Firstly it's the teensiest weeniest little book - just 12,000 words for your £10. But far more significantly, Roberto Trotta has decided, for reasons it surely is impossible to explain rationally, to write the book only using the 1,000 most common words in English. (In practice he only used 707.) When I first saw that I thought that this was an attempt to write a science book for those who struggle to read, so he was sticking to a limited vocabulary. But no - the approach means that Trotta has to go all around the houses to use words in ways they were never intended to be used. So, for instance, a planet is a 'crazy star', an atom (or more precisely, a particle) is a 'drop' and the universe is the 'all-there-is.'
That 1,000 word vocabulary seems painfully arbitrary. I don't even know where he got it from. When I looked up a list of the most common 1,000 words in English, they included both planet and atom, so it seems as if his list has almost been deliberately chosen to be difficult to use. Trotta makes an even more bizarre choice about proper names. He uses people's proper names with gay abandon, but doesn't use country names. So, he calls China, 'the land of Mr. Mao' - which is more like a crossword puzzle clue than something that simplifies the reading. (He also insists on calling people Mr. this and Mr. that, presumably because Mr. and Mrs. are in the list - but when he has said Mr. Einstein 10 times, it just seems weird. Why not just 'Einstein'?)

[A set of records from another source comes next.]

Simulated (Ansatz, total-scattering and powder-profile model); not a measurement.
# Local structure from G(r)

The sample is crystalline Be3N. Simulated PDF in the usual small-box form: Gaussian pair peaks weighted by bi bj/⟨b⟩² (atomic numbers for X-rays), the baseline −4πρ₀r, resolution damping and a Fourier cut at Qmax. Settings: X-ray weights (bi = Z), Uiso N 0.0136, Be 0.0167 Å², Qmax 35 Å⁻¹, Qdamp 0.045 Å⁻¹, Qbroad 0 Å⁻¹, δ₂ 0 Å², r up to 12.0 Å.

And yet... and yet the result is something with a strangely hypnotic, poetic quality. I was reminded most of all of Longfellow's The Song of Hiawatha. This book isn't in verse, but it has the same, slightly mystical, rhythmic feel that translates a fairly ordinary story (like the opening chapter about an astronomer arriving at an observatory) into something magical. I really wanted to read it aloud. It fascinates despite itself. And though I wouldn't say it's a great way to find out about cosmology, as you spend a lot of your time trying to convert the words into something understandable - it certainly gives a feel for the excitement and intensity of the best modern work in the field.
If I have any criticism of the content it's the common one that there is far too much certainty in the way what is inevitably a speculative field is presented. Trotta even says 'We know the age of the All-There-Is is well that it would be like be able to tell the day of the year a stranger in the street came to life to the nearest day just by looking at him.' Admittedly the dating of the big bang hasn't changed much lately - but it has before and it may again. This is emphasised by the way Trotta tells us 'This Early Push [inflation] left space-time shaking with lots of waves, which student-people think they have now picked up with a Far-Seer at the bottom end of our Home-World.' Unfortunately, the BICEP2 experiment this refers to did not do this after all - and what's worse, some even have suggested that what evidence there is suggests inflation is an incorrect model.
So it's a shame Trotta didn't use the exceptional form he has chosen in order to emphasise that science involves model building - more poetic, if you like, than establishing truth. But that didn't stop me liking this little gem. The best comparison I have for it is Alan Garner's Stone Book quartet - and that's a recommendation indeed. (It is on Kindle, but I recommend the paper version, as it's a handsome little book. There is also an audio version, which may be good for the poetic feel, but you probably need to see some of these words to understand what is meant.)